Puns aside, Galperin's comments miss the target. When more than 9,000 households and businesses rip out their thirsty lawns and replace them with drought-tolerant landscaping that requires a fraction of the water over the long run, that's no gimmick. That's real, permanent transformation that will help Los Angeles conserve water for years to come.
Besides, it's unrealistic to expect dramatic water savings from turf removal in the first year. Customers who replace grass with drought-tolerant yards may save little or no water in the beginning, as they have to irrigate to get the new plants established. The savings — typically between 18% and 83% — come in future years when the established landscapes can thrive with minimal water.
It's also unrealistic to expect that Angelenos will continue taking short showers, letting their lawns die and living with other austerity measures once the drought is declared over. Volunteerism only goes so far. Los Angeles — and California — have steadily reduced water usage over the last two decades through laws and incentives that persuade people to install efficient toilets, shower heads and appliances. It makes sense, then, to focus on landscaping, which soaks up 50% of the state's urban water use, and to use incentives to spur the cultural and aesthetic shift needed to elevate a water-sipping native garden to the status of a lush green lawn.
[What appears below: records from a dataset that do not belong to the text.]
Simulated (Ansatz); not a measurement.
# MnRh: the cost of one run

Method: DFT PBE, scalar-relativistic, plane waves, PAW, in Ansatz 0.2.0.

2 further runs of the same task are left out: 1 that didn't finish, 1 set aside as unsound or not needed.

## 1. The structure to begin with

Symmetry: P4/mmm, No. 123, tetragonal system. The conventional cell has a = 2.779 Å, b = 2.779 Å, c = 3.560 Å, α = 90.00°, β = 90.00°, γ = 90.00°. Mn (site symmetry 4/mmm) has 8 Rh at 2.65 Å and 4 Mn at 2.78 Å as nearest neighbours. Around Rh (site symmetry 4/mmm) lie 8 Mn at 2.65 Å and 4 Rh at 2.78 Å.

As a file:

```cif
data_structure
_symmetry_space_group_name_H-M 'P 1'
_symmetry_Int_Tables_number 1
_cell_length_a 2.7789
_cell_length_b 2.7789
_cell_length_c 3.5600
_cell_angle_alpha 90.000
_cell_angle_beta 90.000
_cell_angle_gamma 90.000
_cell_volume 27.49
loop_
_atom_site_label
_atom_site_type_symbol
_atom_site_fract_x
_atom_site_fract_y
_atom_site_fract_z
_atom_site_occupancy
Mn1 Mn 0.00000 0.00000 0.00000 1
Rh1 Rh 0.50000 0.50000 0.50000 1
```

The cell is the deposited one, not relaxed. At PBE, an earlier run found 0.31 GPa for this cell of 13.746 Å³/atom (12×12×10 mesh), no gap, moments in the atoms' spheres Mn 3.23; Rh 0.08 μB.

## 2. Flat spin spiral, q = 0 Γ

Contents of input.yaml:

Galperin is right that turf rebates are expensive, although less pricey than it would be to import water from Northern California to irrigate those lawns. Going forward, the DWP should tighten the program to make sure that ratepayers get the biggest bang for their rebate buck. The utility could also use "Cash in Your Lawn" to help property owners develop landscapes that are not just drought-tolerant but environmentally sustainable. That should be the ultimate goal: yards that capture rainwater and let it soak into the ground rather than shunting stormwater into the gutters where it carries trash and pollutants to the ocean; plants that provide habitat for bees, birds and other wildlife; and a leafy tree canopy to help counter the climate's rising temperatures.